Can you give a more detailed example to demonstrate its strengths? Say you have an app that is mostly server-side rendering Phoenix modules and the team is looking for a cheap way to expose those as a read-only JSON API. Can Camarero help with that? And how exactly?
Maybe I am stupid for not getting it.
It’s read-write since v0.4.0
btw
Well, if there is already Phoenix I honestly do not see any reason to use the library. It’s more about microservices.
You might think about it as about cheap inplace KV-store. In our ecosystem many microservices expose some data. The data is being updated by some internal business rules. At any time it might be queried—here Camarero rocks.
Imagine Redis that might execute code on it’s own—this would be another analogue.
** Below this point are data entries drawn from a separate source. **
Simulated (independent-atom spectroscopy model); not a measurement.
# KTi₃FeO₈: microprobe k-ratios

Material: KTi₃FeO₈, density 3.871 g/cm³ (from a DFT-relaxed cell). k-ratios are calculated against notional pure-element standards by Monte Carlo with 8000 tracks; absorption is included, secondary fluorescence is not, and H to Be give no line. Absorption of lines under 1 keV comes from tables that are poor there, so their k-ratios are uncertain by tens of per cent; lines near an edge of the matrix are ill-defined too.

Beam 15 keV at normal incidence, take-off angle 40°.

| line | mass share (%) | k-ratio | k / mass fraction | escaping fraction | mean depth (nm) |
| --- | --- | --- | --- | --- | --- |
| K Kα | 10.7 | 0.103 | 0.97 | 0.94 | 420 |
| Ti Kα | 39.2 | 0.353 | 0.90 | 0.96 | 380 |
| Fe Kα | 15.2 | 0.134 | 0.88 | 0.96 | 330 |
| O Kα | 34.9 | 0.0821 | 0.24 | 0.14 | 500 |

Example from real life: we collect currency rates from many different sources, make some internal computations (check the validness, cross-compute those not exposed by our providers etc.) Camarero serves the up-to-date rates for currency pairs. It’s faster, easier and to some extent more reliable than Redis. The main advantage is we were able to plug it into existing microservice in literally 10 minutes: one simply adds use Camarero
to the existing Agent
—and voilà. Or, safer and generally better, produces 3 LoCs module that wraps the existing Agent
.
So it’s adding a JSON layer on top of a very minimal app that doesn’t use higher-level libraries like Phoenix or Absinthe? And it’s more like JSON-API-enabling a K/V store shaped data inside the said minimal app?
If so, your title here is confusing.
True, save for the app is not required to be minimal by any mean. Not everything in the world deals with user in any way. There are huge applications running on their own and serving billions of requests. They do not need Phoenix ( I doubt I understand how Absinth is ever connected here.)
I will think about how to make the title less confusing.